I often had to deal with large amounts time series data in my career and I have never been able to give qualified answers or recommendations for one database or another. So in a series of articles I want to learn more about TimescaleDB and InfluxDB.
In this article I will start with parsing a CSV dataset using .NET. The Dataset is going to be used in the upcoming articles.
All code to reproduce the article can be found in my GitHub repository at:
The Dataset
The DWD Open Data portal of the Deutscher Wetterdienst (DWD) gives access to the historical weather data in Germany. I decided to use all available historical air temperature data for Germany given in a 10 minute resolution (FTP Link).

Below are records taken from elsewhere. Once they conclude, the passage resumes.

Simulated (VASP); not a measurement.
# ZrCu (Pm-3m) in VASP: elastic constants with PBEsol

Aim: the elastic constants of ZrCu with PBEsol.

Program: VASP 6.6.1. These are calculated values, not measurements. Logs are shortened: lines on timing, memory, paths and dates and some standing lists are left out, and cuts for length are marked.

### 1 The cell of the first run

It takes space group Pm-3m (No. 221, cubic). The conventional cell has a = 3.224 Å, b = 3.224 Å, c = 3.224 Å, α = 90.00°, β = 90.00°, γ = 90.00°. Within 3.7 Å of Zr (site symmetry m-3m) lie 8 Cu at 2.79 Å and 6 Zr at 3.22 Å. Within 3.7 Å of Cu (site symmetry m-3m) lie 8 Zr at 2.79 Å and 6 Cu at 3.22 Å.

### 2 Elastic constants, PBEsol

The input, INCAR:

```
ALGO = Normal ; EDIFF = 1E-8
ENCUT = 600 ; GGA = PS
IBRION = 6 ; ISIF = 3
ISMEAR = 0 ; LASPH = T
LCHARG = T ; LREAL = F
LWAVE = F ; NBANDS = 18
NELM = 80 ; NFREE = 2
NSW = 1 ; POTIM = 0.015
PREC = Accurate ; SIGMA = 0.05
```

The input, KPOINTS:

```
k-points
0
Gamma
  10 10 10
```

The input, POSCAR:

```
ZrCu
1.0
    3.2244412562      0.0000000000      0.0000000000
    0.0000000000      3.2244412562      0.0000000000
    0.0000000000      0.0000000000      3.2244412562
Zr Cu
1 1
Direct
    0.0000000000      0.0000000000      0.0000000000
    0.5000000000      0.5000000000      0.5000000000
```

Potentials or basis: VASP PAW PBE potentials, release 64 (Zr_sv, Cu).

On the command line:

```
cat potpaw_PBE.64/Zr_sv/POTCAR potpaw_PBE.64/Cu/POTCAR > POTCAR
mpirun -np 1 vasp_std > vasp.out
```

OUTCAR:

If you want to recreate the example, you can find the list of CSV files in the GitHub repository at: GermanWeatherDataExample/Resources/files.md.
The DWD dataset is given as CSV files and has a size of approximately 25.5 GB.
Parsing the Station Data
Let's start by looking at the CSV data for the weather stations given in the file zehn_min_tu_Beschreibung_Stationen.txt
:
We can see, that the file has two header rows and is fixed-width format. This format can be easily parsed with the FixedLengthTokenizer of TinyCsvParser, which needs the indices of the data.
The Station Tokenizer
I start by defining a static class Tokenizers
, which defines the start and end column indices for each property:
// Copyright (c) Philipp Wagner. All rights reserved.
// Licensed under the MIT license. See LICENSE file in the project root for full license information.
using TinyCsvParser.Tokenizer;
namespace Experiments.Common.Csv.Tokenizer
{
public static class Tokenizers
{
public static ITokenizer StationsTokenizer
{
get
{
var columns = new[]
{
new FixedLengthTokenizer.ColumnDefinition(0, 6),
new FixedLengthTokenizer.ColumnDefinition(6, 14),
new FixedLengthTokenizer.ColumnDefinition(15, 23),
new FixedLengthTokenizer.ColumnDefinition(32, 39),
new FixedLengthTokenizer.ColumnDefinition(43, 51),
new FixedLengthTokenizer.ColumnDefinition(52, 61),
new FixedLengthTokenizer.ColumnDefinition(61, 102),
new FixedLengthTokenizer.ColumnDefinition(102, 125),
};
return new FixedLengthTokenizer(columns, true);
}
}
}
}
The Station Model
Now we need the C# class, that maps to the properties of the Station. In the file the end date is optional, so
we need to model it as a nullable DateTime
:
// Copyright (c) Philipp Wagner. All rights reserved.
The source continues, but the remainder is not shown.